Kurdish Militia in Syria Likely to Join with Assad, Putin
US plans to depart as Ankara is seen preparing to clear border area of ‘terrorist’ forces
Kurdish forces in Syria will likely seek an alliance with Moscow and Damascus after the United States announced a looming Turkish incursion into Syria, analysts have told The Media Line.
A statement from the White House after President Donald Trump spoke with Turkish President Recep Tayyip Erdogan on Sunday night revealed that Turkey “will soon be moving forward.”

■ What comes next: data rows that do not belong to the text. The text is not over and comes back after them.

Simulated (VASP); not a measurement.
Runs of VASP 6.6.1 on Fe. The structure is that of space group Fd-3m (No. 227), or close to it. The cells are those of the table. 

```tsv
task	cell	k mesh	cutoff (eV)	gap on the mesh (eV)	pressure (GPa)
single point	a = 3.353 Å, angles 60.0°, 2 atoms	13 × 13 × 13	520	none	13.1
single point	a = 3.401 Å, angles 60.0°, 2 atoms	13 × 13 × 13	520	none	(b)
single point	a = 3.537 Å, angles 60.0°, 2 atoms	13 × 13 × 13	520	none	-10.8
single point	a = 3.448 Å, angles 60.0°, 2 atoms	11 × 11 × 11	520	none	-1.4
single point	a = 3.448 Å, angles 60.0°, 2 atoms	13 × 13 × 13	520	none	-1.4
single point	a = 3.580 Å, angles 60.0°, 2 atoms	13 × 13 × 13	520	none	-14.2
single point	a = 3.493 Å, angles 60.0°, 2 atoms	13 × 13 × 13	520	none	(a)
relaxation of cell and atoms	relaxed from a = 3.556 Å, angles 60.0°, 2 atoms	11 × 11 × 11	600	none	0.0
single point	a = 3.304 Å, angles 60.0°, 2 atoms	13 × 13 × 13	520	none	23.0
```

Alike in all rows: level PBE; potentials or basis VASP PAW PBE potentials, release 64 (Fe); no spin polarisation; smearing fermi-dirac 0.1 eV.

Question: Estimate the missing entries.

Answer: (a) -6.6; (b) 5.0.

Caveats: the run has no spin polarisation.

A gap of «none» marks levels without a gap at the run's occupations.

Ankara sees the Kurdish YPG militia in Syria as connected to the PKK, a Turkey-based Kurdish militia it has declared a terrorist organization. Both Washington and the European Union have also classified the PKK as a terrorist group.
Turkey has long complained about Washington’s alliance with Kurdish forces in northern Syria who have been integral in fighting against Islamic State. The Turks view them as a security threat and want them removed from the area close to the frontier.
The YPG, already weakened after the US got it to remove its defensive positions along the Syrian border, will be in search of an ally to replace the US in order to support its logistical needs. There are fears that with Kurdish forces now having to face an attack by Turkey without American help, ISIS could remerge.
Brett McGurk, the former US special envoy to the global coalition to defeat ISIS, tweeted after the US announcement that Turkey cannot and does not want to deal with tens of thousands of people detained in camps in Syria, where people are at risk of radicalization, something that would lead to a resurgent ISIS.
“Believing otherwise is a reckless gamble with our national security,” McGurk wrote.
Nicholas Danforth, a visiting fellow at the German Marshall Fund in Turkey, told The Media Line that the most likely result of the announcement is that the Kurdish forces will cut a deal with Syria’s Bashar al-Assad and his ally, Russia. This means, he said, that Kurdish forces will give up some autonomy to Assad, and territory to Turkey.
The White House statement added that the US would not support the Turkish operation and its forces would “no longer be in the immediate area.”
The Reuters news agency cited a US official who said the initial withdrawal would be limited to an area close to the Turkish border.
“Russia and Iran will be excited to see the United States leave. They will be less excited about seeing Turkey come in,” Danforth stated.
Muzaffer Senel, an assistant professor of political science and international relations at Istanbul’s Şehir University, agreed that Kurdish forces would try to find a new alliance by going to Moscow and Tehran following a withdrawal of the US and an incursion by Turkey.
“The policy shift of Washington will most probably be welcomed by Russia and Iran,” Senel told The Media Line. “It’s a chance for them to take all of Syria under their control.”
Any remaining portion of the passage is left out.